And finally, sometimes it just doesn’t work out. Not everyone clicks. I’m glad I didn’t click with any of the people above, but it was always frustrating at the time.

--Lessons learned from sending hundreds of messages:
Be casual.
Ask at least one question.
Make sure they know you read their profile.
Don’t be creepy.
Be funny.
Don’t be unattractive.

--When you go on a date, don’t talk too much; if you like the person you’re on a date with, the goal should be to get them to talk more than you do. It has to be a back and forth conversation to work, but whoever talks more usually has a better impression of the date afterwards. If you legitimately like them, you won’t mind listening to them talk anyway.

--I have spectacularly fucked up most of the real life opportunities (i.e. meeting someone through means besides online dating) bestowed on me by giving girls my number instead of getting theirs. Or not even bothering to see if they’re interested. Always get a number.

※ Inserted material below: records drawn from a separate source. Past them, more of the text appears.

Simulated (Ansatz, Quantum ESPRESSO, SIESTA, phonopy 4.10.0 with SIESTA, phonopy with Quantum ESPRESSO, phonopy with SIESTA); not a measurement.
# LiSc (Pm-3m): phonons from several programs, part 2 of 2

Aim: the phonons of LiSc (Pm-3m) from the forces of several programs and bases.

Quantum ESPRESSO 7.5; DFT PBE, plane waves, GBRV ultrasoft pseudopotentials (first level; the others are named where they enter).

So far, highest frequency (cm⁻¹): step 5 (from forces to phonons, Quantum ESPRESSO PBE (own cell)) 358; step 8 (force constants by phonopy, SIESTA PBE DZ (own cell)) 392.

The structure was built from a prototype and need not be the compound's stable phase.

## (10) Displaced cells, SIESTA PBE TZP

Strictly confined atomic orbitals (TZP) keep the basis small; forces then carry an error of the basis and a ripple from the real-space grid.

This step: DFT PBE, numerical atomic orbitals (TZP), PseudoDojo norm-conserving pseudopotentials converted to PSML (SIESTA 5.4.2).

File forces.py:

With all that being said, I still view online dating in a positive light, despite all of its frustrations. This is, of course, primarily due to the fact that I finally found a broad that I’m completely crazy about. Inexplicably, she also really likes me. Yeah, I’m surprised too, but I’m not going to complain. I guess sometimes people just work really well together, but the key is actually meeting them to begin with. Luckily for me, I was prudent enough to praise Billy Madison in my profile and I caught m’lady’s fancy. We never would have met if it weren’t for the wonders of OkCupid, even though we were at the same college for a couple years. Hell, we both almost took jobs in other cities before we met. Meeting the right person can be a bitch.

Anywho, I’d give the online dating experience a A-. It’s not without faults, but it still beats the hell out of the other options for meeting a potential mate after college. I think it has a tendency to make people overly picky when they’re presented with the whole of humanity as options to date, but it’s still really useful for those who are open-minded. It also has a ton of success stories now. It really can work. It’s not as good as the Keurig, but it’s still one of the better things we’ve come up with so far in this millenium.